Job Title: CEO and Founder

Location: Bracknell, UK

Peter Olive is the founder and CEO of Vortex 6, a company that specialises in business enablement services in the networking and IT industry. Over the course of 35 years, Peter has founded several companies in the technology industry across both Europe and Australia. Throughout his career Peter has worked closely with channel partners for many major IT vendors and as a result understands how complicated relationships with these vendors can be, in particular how difficult they are to manage. This is especially true today when the channel is operating in such a highly competitive and tough environment.


What was the most valuable piece of career advice that you received? Know what you're getting into and make sure it's right for you, don't necessarily take the first job that comes along.

What was the worst piece of business advice that you received? Just take a day off, there's no need to tell your boss.

What advice would you give to someone starting their career in IT? Make yourself stand out by being different to the masses, work harder, smarter and always be honest, never break trust.

Did you always want to work in IT? No, when I was entering work, we were still securing confidential envelopes with sealing wax and writing with quill pens. IT was science fiction to me.

What was your first job in IT? Selling HR and payroll bureau (now known as cloud) systems to major corporates in Sydney.

What are some common misconceptions about working in IT? That it's easy and you'll make a ton of money before you're 40.

What tips would you give to someone aiming for a c-level position? Firstly, check that it's really what you want to do, it sounds glamorous but the reality can be different. If after all that you still want to get to that level, then get experience in as many areas of the business that you can, knowing how the financials work, being able to sell to and support clients will go a long way to making it happen.

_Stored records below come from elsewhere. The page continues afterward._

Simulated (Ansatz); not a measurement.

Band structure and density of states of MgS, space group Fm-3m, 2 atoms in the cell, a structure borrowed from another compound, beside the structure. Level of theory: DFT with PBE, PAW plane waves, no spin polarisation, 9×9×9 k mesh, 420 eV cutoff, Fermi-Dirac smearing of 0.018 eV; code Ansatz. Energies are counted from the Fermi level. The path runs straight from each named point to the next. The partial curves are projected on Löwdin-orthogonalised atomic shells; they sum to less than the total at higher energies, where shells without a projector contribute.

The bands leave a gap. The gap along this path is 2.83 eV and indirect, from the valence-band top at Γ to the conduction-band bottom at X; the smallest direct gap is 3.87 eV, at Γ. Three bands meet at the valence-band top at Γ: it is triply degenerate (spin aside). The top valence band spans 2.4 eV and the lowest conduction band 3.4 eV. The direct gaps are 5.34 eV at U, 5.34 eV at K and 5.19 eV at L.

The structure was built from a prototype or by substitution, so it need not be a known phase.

What are your career ambitions and have you reached them yet? I'm nearer the end of my career than the start, I'm happy with what I've achieved and where I am.

Do you have a good work life balance in your current role? It depends on your perspective. I'm at work in my head 7 days a week because it's my own business and that's the only way you can be if you're going to be a success. I probably shouldn't be doing the hours I am now and therefore I would say my work life balance is not as good as I would like.

What, if anything, would you change about the route your career path has taken? I don't even think about that, I can't change it so it's wasted energy contemplating the answer to that question.

Which would you recommend: A coding bootcamp or a computer science degree? If you're going down a technical career path then either is good, I don't think there's a right or wrong path.

How important are specific certifications? If you're technical or in finance - very. If you're non-technical they carry little weight for me.

What are the three skills or abilities you look for in prospective candidates? In order of importance - Attitude, attitude, attitude.

What would put you off a candidate? Unstable work history, having a sense of expectation without being prepared to work for it, unrealistic expectations, poor spoken English and a lack of energy and positivity.

What are the most common mistakes made by candidates in an interview? How can those mistakes be avoided?

My pet topics at the moment:

1. Lack of preparation - how can you decide whether a job or company is right for you if you don't research them. Candidates should be interviewing the employer as well, after all it's their future.

2. 90% of candidates treat the first interview as a discovery meeting, do your research and know what you're walking in to.

3. Lack of clarity about what they want to do.

4. No questions - it demonstrates a lack curiosity about making what could be a life changing decision. Inexplicable why candidates generally don't ask questions. In summary, understand what you want to do and prepare properly so you can make an informed decision should you be fortunate enough to be offered the job.

Do you think it is better to have technical or business skills - or a mix of both? Again, it depends on what you want to do. I know great CEO's from both backgrounds, if I had to choose, I'd say a mix of both.